“My first thought was: Don’t make a spicy margarita,” said Trenchermen bartender Jonah Frank. Challenged by Dan Smith of Barrelhouse Flat to make a drink with pimenton, Spanish smoked paprika, Frank initially found himself tossing around “a bunch of awful ideas.” But eventually he hit upon an approach he hoped would yield a drink not just tasty but restorative.
His inspiration was the Corpse Reviver #2, a classic cocktail designed for the morning after. Described by Frank as “refreshing, invigorating,” it’s made of equal parts aromatized white wine (e.g., Cocchi Americano or Lillet Blanc), orange liqueur (e.g., Combier or Cointreau), lemon juice, and dry gin, with an absinthe rinse. Frank’s thought was to sub in sherry for the wine, for what could be more Spanish?
First, though, he made a syrup with the pimenton, reducing the spice with water and sugar, then letting it sit overnight. To accentuate the flavor of the paprika, he turned to mezcal, “to pump up that smoke a little more.” The ball rolling now, he decided to use tequila in place of the gin and curacao as his orange-flavored spirit. From there it was just a matter of fine-tuning, with a focus on the sherry.
Frank—a big fan of Frazier, where they drink a lot of it—said he winds up using the fortified wine in quite a few cocktails. In this case he decided on a Palo Cortado, which because of its distinctive aging shares characteristics of both amontillado and oloroso. “I like the fig and dry hay,” he said; the sherry also adds to richness. To top the drink off he stuck with the traditional absinthe rinse, “just to brighten it up a little bit.”

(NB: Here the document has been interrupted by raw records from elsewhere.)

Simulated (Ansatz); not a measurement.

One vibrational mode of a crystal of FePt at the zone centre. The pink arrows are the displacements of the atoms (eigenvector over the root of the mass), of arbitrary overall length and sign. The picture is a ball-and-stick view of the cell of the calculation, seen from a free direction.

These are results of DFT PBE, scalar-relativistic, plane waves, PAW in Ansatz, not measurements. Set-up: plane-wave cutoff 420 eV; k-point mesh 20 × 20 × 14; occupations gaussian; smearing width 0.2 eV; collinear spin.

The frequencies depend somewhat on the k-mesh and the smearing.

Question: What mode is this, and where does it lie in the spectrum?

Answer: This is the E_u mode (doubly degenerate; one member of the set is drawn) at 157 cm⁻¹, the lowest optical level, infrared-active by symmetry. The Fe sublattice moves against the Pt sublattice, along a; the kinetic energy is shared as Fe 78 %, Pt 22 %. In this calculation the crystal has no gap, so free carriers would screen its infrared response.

The name of his cocktail is another take on the Corpse Reviver, which made him think of Dia de los Muertos, Day of the Dead, the Mexican holiday commemorating friends and family who have died. An ofrenda, “offering,” is a memorial to a departed loved one— “a little morbid,” Frank said, but nothing to do with salt or parrots.
3/4 oz curacao
3/4 oz Palo Cortado sherry
3/4 oz blanco tequila
3/4 oz lemon juice
1/4 oz mezcal
1/4 oz pimenton syrup
Combine ingredients, add crushed ice, and shake well. Strain into a tumbler (Frank likes to allow some of the ice chips through) and spritz the rim of the glass with absinthe.
Frank has challenged Griffin Benko of Lone Wolf to make a drink with schmaltz, which he says “can go with anything or on top of anything.”